EAST ST. LOUIS - Federal judge Phil Gilbert granted in part and denied in part dismissal in an age discrimination suit alleging a woman was told she was being replaced by a younger mind.
Plaintiff Evelyn Henderson filed a discrimination suit against Parks Aviation Holdings (Ideal), alleging violation of the Age Discrimination in Employment Act (ADEA) and the Illinois Human Rights Act (IHRA).
According to her complaint, Henderson alleges she was given notice on Feb. 24, 2015, that she would be dismissed and replaced by a computer run by a younger staffer. She was later fired on March 6, 2015.
She filed a discrimination complaint on Aug. 31, 2015, with the federal Equal Employment Opportunity Commission (EEOC). She claims she had grounds to file a civil action suit against the defendant for age discrimination based on administrative remedies.
After receiving approval, she then filed a lawsuit.
The defendant denies the allegations, arguing that based on the number of employees they retain and when her case was filed, she had no case against them.
In his Nov. 7 order, Gilbert held that though Henderson had sufficiently plead her claims, she had no proof of her former employer's staff count.
“It is true that the ADEA applies only to employers with at least 20 employees, and that the IHRA applies only to employers with at least 15 employees,” Gilbert wrote. “It is also true that Henderson did not allege in her pleading any facts showing Ideal qualifies as an employer covered by the ADEA or the IHRA.”
Gilbert penned a warning to the defendant, informing it that if it did employ an adequate number of employees subjecting them to the ADEA and IHRA statutes when Henderson was fired, "the Court encourages it to file a motion for summary judgment on the issue as soon as possible."

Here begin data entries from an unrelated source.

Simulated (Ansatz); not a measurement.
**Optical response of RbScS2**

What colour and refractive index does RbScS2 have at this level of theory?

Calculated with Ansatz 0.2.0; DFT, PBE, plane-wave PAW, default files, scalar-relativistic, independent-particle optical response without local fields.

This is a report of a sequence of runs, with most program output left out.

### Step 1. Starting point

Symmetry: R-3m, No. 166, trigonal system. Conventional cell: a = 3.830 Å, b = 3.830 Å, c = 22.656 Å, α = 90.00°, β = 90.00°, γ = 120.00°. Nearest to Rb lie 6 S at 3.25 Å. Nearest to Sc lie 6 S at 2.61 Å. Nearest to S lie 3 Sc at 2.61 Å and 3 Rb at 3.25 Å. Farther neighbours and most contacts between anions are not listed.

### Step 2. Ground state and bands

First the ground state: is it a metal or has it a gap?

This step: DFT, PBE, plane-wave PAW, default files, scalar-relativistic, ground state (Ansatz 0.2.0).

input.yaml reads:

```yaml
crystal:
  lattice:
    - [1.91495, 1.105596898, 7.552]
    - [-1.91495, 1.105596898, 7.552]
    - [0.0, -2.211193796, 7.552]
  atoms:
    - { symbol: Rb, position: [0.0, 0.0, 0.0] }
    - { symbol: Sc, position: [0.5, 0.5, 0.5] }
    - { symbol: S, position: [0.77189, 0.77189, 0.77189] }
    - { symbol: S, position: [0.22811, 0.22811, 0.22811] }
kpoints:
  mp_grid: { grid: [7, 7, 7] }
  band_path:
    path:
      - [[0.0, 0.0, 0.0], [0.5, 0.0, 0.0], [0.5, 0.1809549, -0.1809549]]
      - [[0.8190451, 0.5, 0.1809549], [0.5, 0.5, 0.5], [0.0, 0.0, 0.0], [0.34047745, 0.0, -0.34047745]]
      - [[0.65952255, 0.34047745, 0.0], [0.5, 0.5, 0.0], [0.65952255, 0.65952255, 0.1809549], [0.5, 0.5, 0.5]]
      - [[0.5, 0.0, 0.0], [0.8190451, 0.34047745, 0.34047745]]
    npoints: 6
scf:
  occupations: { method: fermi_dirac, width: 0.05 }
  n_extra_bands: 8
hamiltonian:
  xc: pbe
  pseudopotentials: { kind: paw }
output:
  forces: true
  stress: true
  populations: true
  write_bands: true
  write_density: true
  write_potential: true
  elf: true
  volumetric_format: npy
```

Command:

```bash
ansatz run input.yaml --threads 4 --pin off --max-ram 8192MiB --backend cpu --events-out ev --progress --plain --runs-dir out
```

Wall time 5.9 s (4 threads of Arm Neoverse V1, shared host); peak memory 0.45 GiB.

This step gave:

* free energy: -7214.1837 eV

Gilbert agreed that the claim was not filed in a timely manner. Henderson argues she had 300 days to file the claim, but Gilbert wrote that the claim must be filed within 180 days of the date of the alleged civil rights violation.
“This is shorter than the 300-day time period for filing a charge to exhaust of administrative remedies prior to a federal discrimination claim in a ‘deferral state’ like Illinois,” Gilbert wrote.
He added that the plaintiff's 300-day argument was only valid for the federal EEOC violation and not her state claims, meaning her claim was filed more than a week late.
“She filed a charge with the EEOC 188 days later, eight days too late to have timely filed a charge to support her claim,” Gilbert wrote.
Gilbert dismissed her age discrimination claim under IHRA without prejudice for failure to exhaust administrative remedies.